Notes on blktap2 and tapdisk 

 

# Some notes on how how tapdevs and associated devices are created. It begins here:
 
libxl:libxl__blktap_devpath calls libblktapctl.so:tap_ctl_create directly.
xenops/device.ml:mount calls it indirectly by invoking tap-ctl with the create option (which calls tap-ctl:tap_cli_create)
  
# This function in libblktapctl.so does 4 important things that are listed below
tap_cli_create:
  tap_ctl_allocate
  tap_ctl_spawn
  tap_ctl_attach
  tap_ctl_open
  
tap_ctl_allocate:
  # Open the blktap driver
  # Allocate a ring device and an IO device using the BLKTAP2_IOCTL_ALLOC_TAP ioctl (see below).
  # tap_ctl_make_device then makes the ring device node /dev/xen/blktap-2/blktapX and an IO device node /devxen/blktap-2/tapdevX
  
tap_ctl_spawn:
  # Start a new tapdisk2 process that will be associated with the X tap devices.
  # tapdisk2 creates the listener socket for the new process.
  # tapdisk2 registers the tapdisk_control_handle_request
  
tap_ctl_attach:
  # Attach to the listening tapdisk2 process just started so now messages can be passed between libblktapctl.so and that process.
  
tap_ctl_open:
  # Send the TAPDISK_MESSAGE_OPEN to the new tapdisk2 process.
  
# In the new tapdisk2 process associated with the X devices allocated above.
tapdisk_control_handle_request:
  # Get message TAPDISK_MESSAGE_OPEN and call:
  tapdisk_control_open_image:
    # Send the BLKTAP2_IOCTL_CREATE_DEVICE ioctl to blkdev (see below).

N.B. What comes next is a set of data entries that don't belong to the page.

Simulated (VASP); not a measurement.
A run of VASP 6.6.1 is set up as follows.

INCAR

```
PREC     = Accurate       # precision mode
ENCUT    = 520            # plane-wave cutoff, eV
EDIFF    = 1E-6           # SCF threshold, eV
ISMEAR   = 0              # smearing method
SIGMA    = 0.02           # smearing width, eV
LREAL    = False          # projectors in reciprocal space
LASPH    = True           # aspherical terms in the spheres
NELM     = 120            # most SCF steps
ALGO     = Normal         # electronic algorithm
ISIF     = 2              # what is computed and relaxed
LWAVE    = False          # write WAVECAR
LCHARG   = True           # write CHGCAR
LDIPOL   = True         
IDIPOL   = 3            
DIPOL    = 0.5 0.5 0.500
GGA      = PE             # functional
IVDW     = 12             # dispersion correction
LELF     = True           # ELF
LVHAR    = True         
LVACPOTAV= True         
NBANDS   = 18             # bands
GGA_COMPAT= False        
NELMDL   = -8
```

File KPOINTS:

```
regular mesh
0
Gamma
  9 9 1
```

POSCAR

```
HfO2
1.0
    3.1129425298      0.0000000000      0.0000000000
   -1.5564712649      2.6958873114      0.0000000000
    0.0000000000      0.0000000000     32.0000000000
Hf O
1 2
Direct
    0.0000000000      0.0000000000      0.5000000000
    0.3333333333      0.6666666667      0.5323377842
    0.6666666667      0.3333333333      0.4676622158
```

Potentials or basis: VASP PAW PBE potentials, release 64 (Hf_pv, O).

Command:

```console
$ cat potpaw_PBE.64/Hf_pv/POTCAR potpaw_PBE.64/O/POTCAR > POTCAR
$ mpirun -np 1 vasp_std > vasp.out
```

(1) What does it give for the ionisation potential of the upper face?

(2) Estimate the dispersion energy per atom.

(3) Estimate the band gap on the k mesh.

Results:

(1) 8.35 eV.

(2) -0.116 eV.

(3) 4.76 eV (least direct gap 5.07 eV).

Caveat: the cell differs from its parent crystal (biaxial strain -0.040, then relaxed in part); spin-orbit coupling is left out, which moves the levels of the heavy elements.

# Down in the blktap driver, the above activity translates to:
blktap_control_ioctl:
  # BLKTAP2_IOCTL_ALLOC_TAP maps to BLKTAP_IOCTL_ALLOC_TAP
  # Call blktap_control_create_tap to create the tap ring and IO devices.
  
blktap_ring_ioctl:
  # BLKTAP2_IOCTL_CREATE_DEVICE maps to BLKTAP_IOCTL_CREATE_DEVICE_COMPAT. Calls:
  blktap_device_create:
    # Sets up the /dev/tdx node name (note little x corresponds to a, b, c...)
    # Creates and adds the actual block device with add_disk() (see include/linux/genhd.h for generic block disk devices).
    # The rest happens in the standard udev way.
  
 
NOTE: when destroying a tapdev with tap-ctl the process id is the tapdisk2 process that own the tap devs. The minor number is what is called X above.